In a stinging rebuke of the government’s case, the court held that “only with a jaundiced eye and with an inference of guilt that's inconsistent with the presumption of innocence could a reasonable jury ever convict this defendant, and that “it would be a miscarriage of justice to permit this case to go to the jury.” The court concluded that “the defendant in this case should never have been prosecuted and she should be permitted to resume her career.”

Even though the court acquitted Stevens, as I discuss in the Tax Notes article, “Stevens: Is Zealous Advocacy Obstruction of Justice?”, 132 Tax Notes 1169 (9/12/11) here, this prosecution has implications for any lawyer, including tax lawyers, who regularly deal with the government.

Courts Reject More BS Tax Shelters (10/5/11)

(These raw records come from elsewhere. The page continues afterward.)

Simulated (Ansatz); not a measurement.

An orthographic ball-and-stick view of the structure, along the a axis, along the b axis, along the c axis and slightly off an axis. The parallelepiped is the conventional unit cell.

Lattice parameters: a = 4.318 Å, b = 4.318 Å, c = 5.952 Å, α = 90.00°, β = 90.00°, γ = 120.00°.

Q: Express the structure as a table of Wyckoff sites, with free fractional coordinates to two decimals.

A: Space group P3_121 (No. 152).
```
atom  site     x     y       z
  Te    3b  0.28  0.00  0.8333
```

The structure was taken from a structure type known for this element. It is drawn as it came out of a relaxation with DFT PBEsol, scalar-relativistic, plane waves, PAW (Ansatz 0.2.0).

DOJ Tax is touting the stunning phenomenon of three major victories in BS tax shelters all in a single day. See Press Release, Justice Department Prevails in Three Tax Shelter Cases on Same Day (10/4/11), here (with links to the pdf files for the opinions). All of these cases were tried to judges in U.S. district courts. (Note the Altria case I discussed in the prior blogs here was tried to a jury with the same outcome.)

The common thread of these tax shelter is captured in Michael Graetz's famous characterization of a tax shelter as: "a deal done by very smart people that, absent tax considerations, would be very stupid." That is not a complete definition -- it is more like Potter Stewart's famous quotation (presented here in full):
I shall not today attempt further to define the kinds of material I understand to be embraced within that shorthand description ["hard-core pornography"]; and perhaps I could never succeed in intelligibly doing so. But I know it when I see it, and the motion picture involved in this case is not that.
Well, these courts knew abusive tax shelters when they saw them, as did the jury and judges in Altria.

Friday, September 30, 2011

Altria # 4 - Second Circuit Declines Altria's Invitiation to Sustain a BS Tax Shelter (9/30/11)

The Second Circuit recently rejected another hokey tax shelter in Altria Group, Incorporated v. United States, 658 F.3d 276 (2d Cir. 2011), here. I have previously blogged on the trial level results in the following blogs: (i) Altria # 1 - Frank Lyon and tax shelters (3/20/10), here, (2) Altria #2 - Economic Substance and Juries (3/22/10), here, and (iii) Altria #3 - What Were Those Guys Smoking? (3/23/10), here.

The only question I have about the appeal is whether Altria really harbored the fantasy that, having failed to smoke these these shelters past the jury and then the district judge, the Second Circuit just would not be paying attention? Altria's goofy adventures -- first in getting into these shelters and then thinking that it could con the jury and the judges -- should be the best refutation that if we just let business people be business people they will make good decisions.

Wednesday, September 28, 2011

Superseding Indictment for Dr. Ahuja Adding Conspiracy Count (9/28/11)

Jeff Neiman posted a blog this morning in the superseding indictment for Dr. Ahuja. See Jeff Neiman, Superseding Indictment: HSBC India Customer Charged (9/28/11), here. Jeff's Blog entry has a good discussion and link to the superseding indictment, so I recommend it and will not repeat it here, other than to note that the allegations which flesh out any conspiracy charge are quite interesting. I have previously blogged the original indictment which did not include the conspiracy charge, here.
I do note the nature of conspiracy charges in this context by this cut and paste from my book (footnotes omitted):
Not surprisingly, therefore, the Government trots out the conspiracy charge whenever it can imagine more than one bad guy behind the tree – it is so easy to do. The conspiracy count allegations are framed as a cascade of allegations telling a damning story (if true and, although literally true, not misleading), but sometimes producing more heat than light. This contrasts with counts for the tax offenses which are dry, sparse, boring, and usually not even flowered up for dramatic effect. The benefits for the Government are great, and the downsides are few; after all, the prosecutors’ life and liberty are not at stake. This means, of course, that the Government’s power to tack on conspiracy charges can be abused, particularly with a weapon as potent and elastic as conspiracy. The Supreme Court has noted that:
We agree that indictments under the broad language of the general conspiracy statute must be scrutinized carefully as to each of the charged defendants because of the possibility, inherent in a criminal conspiracy charge, that its wide net may ensnare the innocent as well as the culpable.